Pursuant to Section 13 or 15(d) of the
Securities Exchange Act of 1934


Date of report (Date of earliest event reported) November 13, 2012



(Exact Name of Registrant as Specified in Charter)







(State or Other Jurisdiction
of Incorporation)


File Number)


(IRS Employer
Identification No.)


245 Park Avenue, 44th Floor, New York, NY



(Address of Principal Executive Offices)


(Zip Code)


Registrant’s telephone number, including area code (212) 750-7300



(Former Name or Former Address, if Changed Since Last Report)

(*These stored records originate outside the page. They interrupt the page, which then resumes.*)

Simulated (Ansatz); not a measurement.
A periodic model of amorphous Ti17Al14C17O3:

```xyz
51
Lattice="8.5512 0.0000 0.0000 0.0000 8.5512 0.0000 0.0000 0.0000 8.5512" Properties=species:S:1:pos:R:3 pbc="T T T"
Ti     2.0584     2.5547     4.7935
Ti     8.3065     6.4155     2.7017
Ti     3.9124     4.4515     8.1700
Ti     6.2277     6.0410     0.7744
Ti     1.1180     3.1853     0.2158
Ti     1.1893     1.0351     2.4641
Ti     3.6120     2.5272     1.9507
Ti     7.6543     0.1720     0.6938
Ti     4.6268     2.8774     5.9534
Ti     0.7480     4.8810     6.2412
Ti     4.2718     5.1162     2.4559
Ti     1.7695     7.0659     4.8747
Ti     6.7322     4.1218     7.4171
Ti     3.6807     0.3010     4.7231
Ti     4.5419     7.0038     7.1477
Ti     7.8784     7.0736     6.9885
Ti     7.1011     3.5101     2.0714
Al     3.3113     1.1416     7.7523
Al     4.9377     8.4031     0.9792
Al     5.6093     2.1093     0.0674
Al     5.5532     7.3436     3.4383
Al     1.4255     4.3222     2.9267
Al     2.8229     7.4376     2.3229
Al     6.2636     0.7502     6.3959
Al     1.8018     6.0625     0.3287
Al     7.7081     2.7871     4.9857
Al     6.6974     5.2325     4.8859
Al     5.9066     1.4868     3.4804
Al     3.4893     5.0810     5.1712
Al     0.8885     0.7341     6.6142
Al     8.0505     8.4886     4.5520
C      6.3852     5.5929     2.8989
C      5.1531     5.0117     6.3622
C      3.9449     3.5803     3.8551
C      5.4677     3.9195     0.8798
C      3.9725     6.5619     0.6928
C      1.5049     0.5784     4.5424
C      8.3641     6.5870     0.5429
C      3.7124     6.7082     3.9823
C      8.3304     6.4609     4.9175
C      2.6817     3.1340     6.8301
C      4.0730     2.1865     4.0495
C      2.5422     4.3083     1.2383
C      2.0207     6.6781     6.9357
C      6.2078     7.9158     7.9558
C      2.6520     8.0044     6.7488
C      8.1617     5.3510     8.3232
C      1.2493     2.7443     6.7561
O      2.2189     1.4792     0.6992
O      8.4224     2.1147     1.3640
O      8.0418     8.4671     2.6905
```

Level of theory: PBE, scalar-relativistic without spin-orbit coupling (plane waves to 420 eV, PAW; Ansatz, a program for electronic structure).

Check the appropriate box below if the Form 8-K filing is intended to simultaneously satisfy the filing obligation of the registrant under any of the following provisions (see General Instruction A.2. below):


o    Written communications pursuant to Rule 425 under the Securities Act (17 CFR 230.425)


o    Soliciting material pursuant to Rule 14a-12 under the Exchange Act (17 CFR 240.14a-12)


o    Pre-commencement communications pursuant to Rule 14d-2(b) under the Exchange Act (17 CFR 240.14d-2(b))


o    Pre-commencement communications pursuant to Rule 13e-4(c) under the Exchange Act (17 CFR 240.13e-4(c))





Item 2.03  Creation of a Direct Financial Obligation or an Obligation Under an Off-Balance Sheet Arrangement of a Registrant.


On November 13, 2012, Ares Capital Corporation (“Ares Capital”) issued an additional $40 million aggregate principal amount of 4.75% Convertible Senior Notes due 2018 (the “Additional Convertible Notes”) in connection with an inbound inquiry from a fundamental institutional investor.  The Additional Convertible Notes were issued pursuant to the Indenture, dated October 10, 2012 (the “Indenture”), between Ares Capital and U.S. Bank National Association, as trustee (the “Trustee”).  The Additional Convertible Notes constitute additional notes under the Indenture and will be treated as a single series with, have the same terms and same CUSIP number as, and are fungible with, the $230 million aggregate principal amount of Ares Capital’s 4.75% Convertible Senior Notes due 2018 previously issued under the Indenture on October 10, 2012 (the “Existing Convertible Notes” and, together with the Additional Convertible Notes, the “Convertible Notes”).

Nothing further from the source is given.